- Consequences of Intestacy (No Estate Plan)
- Probate: Probate case must be opened
- After opening the probate case with the court, the personal representative takes the following steps:
- inventory and collect the decedent's property
- pay any debts and taxes
- distribute the remaining property to the beneficiaries
- Estate is diminished by attorney fees
- Heirs do not have immediate access to assets
- Bond: Executor must pay surety bond to probate court
- Distribution: Assets are distributed according to state intestacy laws
- Advantages of a Will over Intestacy
- Waiver of Bond: Although estate will still go through probate, the executor’s surety bond can be waived
- Distribution: Assets are distributed according to decedent’s wishes
- Guardianship: Ability to name a guardian for minor children
- Advantages of a Revocable Trust over a Will
- Probate Avoidance: Any assets transferred to a trust during your lifetime will avoid probate at death
- Diminished attorney Fees
- Immediate access to assets
- No need to appear in court or obtain court approval for payment of debts, distribution, and termination of the trusts
- Disability Planning: A revocable trust allows a trustee to manage a disabled client’s trust assets without the need to resort to guardianship arrangements, which can be expensive
- Confidentiality: Unlike a will, a living trust is not filed with the probate court when the client dies. Therefore, the details of the client’s estate plan do not become a part of the public record.
- Protection from Renunciation: Under Illinois law, a surviving spouse may renounce a will and elect to take a third of the estate (half if there is no descendant after payment of creditors). Trust assets are not included in the estate for this purposes.

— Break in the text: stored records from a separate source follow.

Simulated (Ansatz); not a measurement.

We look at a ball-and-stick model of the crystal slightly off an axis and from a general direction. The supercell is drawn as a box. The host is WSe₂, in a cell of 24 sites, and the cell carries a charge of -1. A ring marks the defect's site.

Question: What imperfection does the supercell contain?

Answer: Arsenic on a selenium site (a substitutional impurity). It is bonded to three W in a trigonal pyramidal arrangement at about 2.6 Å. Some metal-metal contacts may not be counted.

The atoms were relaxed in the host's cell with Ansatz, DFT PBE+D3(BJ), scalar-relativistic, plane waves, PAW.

- Financial Control: By properly drafting your trust, you can ensure that the assets in question are distributed in a financially responsible manner to your heirs.
- Note: Wills DO have some advantages over trusts
- Ability to Select a Fiscal Year: The estate can select a fiscal year, while the trust must be a calendar-year taxpayer.
- Shortened Claims Period: Probate shortens claims period from two years to six months – For professionals who have personal exposure for their work, probating may be desirable.